I'd like to work on a BB Code filter for a PHP website. (I'm using CakePHP, it would be a BB Code helper). I have the following requirements:
BB Code can be nested. So something like this is valid
[block] [block] [/block] [block] [block] [/block] [/block] [/block]
Bbcodes can have 0 or more parameters.
Example:
[video: url="url", width="500", height="500"]Title[/video]
BB Code might have multiple behaviours
Let's say
[url]text[/url]
would be transformed to[url:url="text"]text[/url]
or the video BB Code would be able to choose between YouTube, Dailymotion, etc.
I've already done something with regex, but my biggest problem was matching parameters. In fact, I got nested BB Code and BB Code with 0 parameters to work. But when I added a regex match for parameters, it didn't match nested BB Code correctly:
"\[($tag)(=.*)\"\](.*)\[\/\1\]"
(It wasn't .*
but the non-greedy matcher)
I don't have the complete regex with me right now, But I had something that looked like that(above).
Is there a way to match BB Code with regex or something else?

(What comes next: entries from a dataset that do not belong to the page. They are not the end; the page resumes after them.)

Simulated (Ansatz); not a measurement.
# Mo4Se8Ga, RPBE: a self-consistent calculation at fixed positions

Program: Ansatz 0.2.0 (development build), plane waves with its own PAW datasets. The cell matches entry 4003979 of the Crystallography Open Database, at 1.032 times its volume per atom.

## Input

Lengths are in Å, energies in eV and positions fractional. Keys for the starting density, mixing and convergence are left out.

The only thing I can think of is to use the visitor pattern and to split my text with each possible tags. This way, I can have a bit more of control over my text parsing and I could probably validate my document so if the input text doesn't have valid BB Code... I could notify the user with a error before saving anything.
I would use SableCC to create my text parser.